Lectures on Christianity in the Middle East

In March the Institute cosponsored a lecture series at Brigham Young University titled “Christianity in the Middle East.” The series provided a historical overview of the eastward spread of Christianity into the pagan Near East, a subject largely neglected in religious and sociocultural studies. Over many centuries, Christian groups maintained a presence in the region, leaving behind a notable literary, monumental, and artistic legacy that is increasingly being recognized as an important part of the world’s cultural heritage.

Early Syriac Christianity
Dr. Lucas Van Rompay, professor of Eastern Christianity and director of Duke University’s Center for Late Ancient Studies, kicked off the series on 10 March with a lecture titled “Early Syriac Christianity.” Focusing on the pre-Islamic period (200-600 ad), when Syriac Christianity absorbed aspects of Greek culture, Van Rompay showed slides of mosaics and wall paintings that blend Syriac and Greek elements, such as script in both languages. Notably, one wall painting features Abgar Ukkama and the Roman emperor Constantine, supposedly the first two rulers to convert to Christianity. Tradition holds that King Abgar of Edessa, a Mesopotamian city that became a center of Christianity in the fourth century ad, exchanged letters with Jesus, resulting in the conversion of Abgar and his entire city. This tradition, along with Greek language and philosophy, was the primary shaping influence of Syriac Christianity, Van Rompay said.

Christianity under Islam
On 17 March, Dr. Sidney H. Griffith, professor of Semitic languages at The Catholic University of America, spoke on the topic “Christianity under Islam in the Pre-Modern World.” Griffith is a specialist in Syriac and Arabic Christianity, and he chairs the advisory board for BYU’s Eastern Christian Texts series. He began by noting that the Qur<an, which presumes familiarity with the Old Testament and related lore, offers a critique of Christianity, referring to Christians vaguely as “people of the book” and viewing Jesus Christ as one of God’s messengers but not as his Son. He then spoke of the challenges that Christianity posed to Islam in the pre-Modern period (from the time of Mohammed to the Crusades). For example, after the Abassid revolt in ad 750, Christians in the Middle East gradually became enculturated into the Islamic community. Muslim scholars took notice of the three primary Eastern Christian groups (Melchites, Jacobites, Nestorians) and set about trying to refute their beliefs.
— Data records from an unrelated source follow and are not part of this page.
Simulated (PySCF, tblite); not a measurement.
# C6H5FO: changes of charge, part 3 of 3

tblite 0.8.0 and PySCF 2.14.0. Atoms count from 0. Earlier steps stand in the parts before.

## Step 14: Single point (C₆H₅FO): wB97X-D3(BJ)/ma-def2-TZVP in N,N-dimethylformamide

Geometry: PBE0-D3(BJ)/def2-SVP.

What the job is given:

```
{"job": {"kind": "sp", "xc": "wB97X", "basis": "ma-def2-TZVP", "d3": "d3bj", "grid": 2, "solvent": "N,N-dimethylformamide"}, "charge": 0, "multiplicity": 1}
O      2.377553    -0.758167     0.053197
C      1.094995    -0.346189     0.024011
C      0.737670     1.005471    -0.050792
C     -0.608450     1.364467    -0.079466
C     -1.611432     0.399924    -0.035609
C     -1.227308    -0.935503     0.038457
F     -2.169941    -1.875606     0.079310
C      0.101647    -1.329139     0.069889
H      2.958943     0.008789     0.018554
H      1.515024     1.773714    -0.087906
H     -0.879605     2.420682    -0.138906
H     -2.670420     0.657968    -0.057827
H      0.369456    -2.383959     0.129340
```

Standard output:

After describing the culture of Arabic-speaking Christians and the development of Christian theology at the hands of Christian-Arab theologians, Griffith focused on the plight of Christians living under Islamic rule: deprivation, subservience, and requirements to pay a tax for protection, to wear distinctive clothing, and to refrain from expressing their faith publicly and seeking converts among Muslims. Their lives of hardship led them to see the Islamic conquest in terms of “the apocalyptic mode” of the book of Daniel, he said–as evidence of God’s punishment of Christians who must await their deliverance. Griffith characterized Christian influence in the pre-Modern Islamic world as one of “diminution” until the irruption of Christian missionaries during the Crusades.

History of Eastern Christianity
The final lecture in the series, on 31 March, was by Bishop Mar Bawai Soro of the Assyrian Church of the East. Six years ago, Bishop Soro was instrumental in helping to open a dialogue between CPART (part of the Institute) personnel and ecclesiastical authorities overseeing the archives of the Vatican Apostolic Library in Rome. This led to an agreement between Brigham Young University and the Vatican authorizing CPART to digitize 28 ancient Syriac documents from the library’s excellent collections.

Bishop Soro began his lecture by acknowledging the strength of his ties with BYU and CPART and then gave a brief history of Eastern Christianity from its origins in the Judeo-Christian tradition as developed in Mesopotamia. Syriac Christianity stemmed from Jerusalem after the destruction of the temple in ad 70, he said. In Syriac Christianity one can find a cultural, spiritual, linguistic snapshot of the same society that Jesus and his apostles experienced. In the third and fourth centuries, Artistotelian logic, philosophy, and ethics began to be translated into Syriac in Syria and northern Mesopotamia by the Syriac Christians. After the rise and establishment of Islam, a number of the caliphs became interested in Greek philosophy and absorbed vast quantities of Greek learning into Arabic, often by Christian translators. Later in the Middle Ages, Greek philosophy, augmented by Arabic learning, was introduced to the West in translations from Arabic to Latin, leading to the European Enlightenment.

He concluded by noting two events that are bringing the scattered Christians of Syriac persuasions together. First is a 30-year-old initiative of the Archdiocese of Vienna called Pro Oriente–a dialogue between the Western and Eastern Churches. The second is the BYU initiative with the Vatican library, making ancient Syriac Christian manuscripts available for study by scholars all over the world.